Course date

7 July - 18 July, 2003
Application deadline:
15 February, 2003
Course Director(s): 

Judit Frigyesi

Bar-Ilan University, Department of Music, Ramat-Gan, Israel
Course Faculty: 

Michael Beckerman

New York University, Arts and Science, Music, New York, United States of America

Walter Feldman

Jewish Music Research Center, Jerusalem, Israel

Ruth HaCohen (Princzower)

Hebrew University of Jerusalem, Musicology, Jerusalem, Israel

Jaroslav Mihule

Charles University, Prague, Czech Republic

The purpose of this course is threefold. First, it explores the potential of music to articulate personal and group responses to problems of society. Second, it will articulate some of the special problems of the twentieth century as they manifest in music. Third, it will place the musical culture of Eastern Europe within the European cultural milieu by showing the ways in which it reflected both the common anxieties of European art and the particular problems of the region.

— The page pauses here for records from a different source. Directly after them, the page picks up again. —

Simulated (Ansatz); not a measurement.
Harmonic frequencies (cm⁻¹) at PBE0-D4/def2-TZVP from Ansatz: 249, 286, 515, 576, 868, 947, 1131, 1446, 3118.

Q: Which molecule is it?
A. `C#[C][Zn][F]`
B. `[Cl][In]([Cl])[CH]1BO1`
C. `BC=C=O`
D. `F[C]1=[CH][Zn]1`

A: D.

Two units of the course will present general problems of music, the first one dealing with nationalism and the second one with the tension between individual and communal expression/demands. The remaining three units will discuss these and other problems in their relation to three countries: the Czech Republic, Turkey and Hungary. In the course of the twentieth century, these countries went through a series of changing self definitions, which in the case of Hungary and Turkey involved also the transition from an imperial statehood-identity to a definition of nation that was based on (real or imagined) ethnic unity. In the case of all of these countries the relation with "Europe" (as an imaginary cultural entity) played a major role. All these issues influenced and were played out in the domain of culture. They manifested themselves in the policy making of music as a social activity as well as in the personal responses of composers and public regarding musical style.